I was riding to church tonight, looking at the city which was seen very nicely as conditions were unusually clear. I was also thinking about how a deacon had asked me in the morning how the writing was going and I told him I sent a poem in to the New Yorker. The actual conversation was interesting enough, but as I was riding along I took it along imaginary lines and ended up telling myself a pretty good joke.
So my wife, who had already been making fun of me for noticing the city, wanted to know what I was laughing about. At first I told her she probably would not understand. Then, as we were exiting the freeway I saw how I could explain it to her.
You have to know about the poem. It came about on Thursday morning when I kicked a piece of snow which had fallen off of a car. The thing clattered like a solid brick when I kicked it. As a result, the muse came on me pretty hard.
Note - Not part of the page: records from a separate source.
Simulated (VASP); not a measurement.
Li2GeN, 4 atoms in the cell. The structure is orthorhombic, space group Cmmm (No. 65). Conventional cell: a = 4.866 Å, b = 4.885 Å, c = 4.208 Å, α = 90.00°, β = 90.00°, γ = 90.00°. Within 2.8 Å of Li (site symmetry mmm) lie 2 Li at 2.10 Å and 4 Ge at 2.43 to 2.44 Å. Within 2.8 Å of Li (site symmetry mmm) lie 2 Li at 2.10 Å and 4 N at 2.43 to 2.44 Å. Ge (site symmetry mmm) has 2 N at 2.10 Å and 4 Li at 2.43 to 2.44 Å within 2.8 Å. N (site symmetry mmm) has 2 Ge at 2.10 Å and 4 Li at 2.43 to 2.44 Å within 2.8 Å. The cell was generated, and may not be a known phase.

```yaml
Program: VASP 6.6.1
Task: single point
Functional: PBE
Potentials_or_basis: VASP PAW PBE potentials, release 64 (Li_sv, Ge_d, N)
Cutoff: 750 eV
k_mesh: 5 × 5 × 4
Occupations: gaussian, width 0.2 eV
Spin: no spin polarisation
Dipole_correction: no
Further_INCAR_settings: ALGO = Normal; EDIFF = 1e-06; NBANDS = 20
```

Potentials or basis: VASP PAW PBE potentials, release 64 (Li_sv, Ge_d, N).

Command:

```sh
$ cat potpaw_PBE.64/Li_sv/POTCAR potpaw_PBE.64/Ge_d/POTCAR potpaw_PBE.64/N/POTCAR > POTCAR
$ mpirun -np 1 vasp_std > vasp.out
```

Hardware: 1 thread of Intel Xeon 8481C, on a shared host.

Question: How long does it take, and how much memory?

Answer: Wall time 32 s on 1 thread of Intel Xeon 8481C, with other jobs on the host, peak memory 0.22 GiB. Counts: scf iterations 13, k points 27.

The conversation with the deacon had been about how the New Yorker audience would be high-brow, and I contended it was middle-brow at best, etc. He said their cartoons were unintelligible. In the imaginary part of this conversation he would have asked me what the poem was about, and I would have told him, and then he would have asked me how the poem went. Then I would have said:
Kick, kick,
Brick, brick.
I’m not
A beatnik.
And added, “You have to admit it is fraught with lyrical depths.”
My wife repeated it to me with tears in her eyes.
I probably should have added, in the imaginary conversation, “I know it will succeed. That’s poetry so deep neither you nor I who wrote it understand what it means.”
When I read my poem to my wife she wanted to know why I was writing second-grader poetry. That was not entirely inaccurate, but what really made the list of immortal sayings, having been subjected to a further poem, was:
“I see the muse is really with you tonight.”
I was coming out of a meeting at work. At work we have three different sites, and so we walk back and forth between them. As I said, I was coming out of a meeting so I was in one of the strange moods such events usually elicit from me, and my way led me past another place where the government has some sort of center for dealing with “challenged” people.
We sometimes listen to the challenged people shouting and crying out on the other side of the walls of my department. (We sometimes wonder if this government center is not somehow a branch of one of the many of our government’s surveillance and security operations, a little Gitmo for the local suspects.) They have a lot of vans in their parking lot most of the time, and among them I noticed a minivan with the logo of channel five.
So I went inside and casually remarked to a colleague that channel five was next door.
“Oh really?”
“Yeah, if you act like a retard and head over there, maybe you can get on TV.”
He thought it was the funniest thing I had ever told him.
I’d hate to just keep all this to myself since I have received it as a gift. So I pass it on. And may the muse be with you in potent doses, my friend.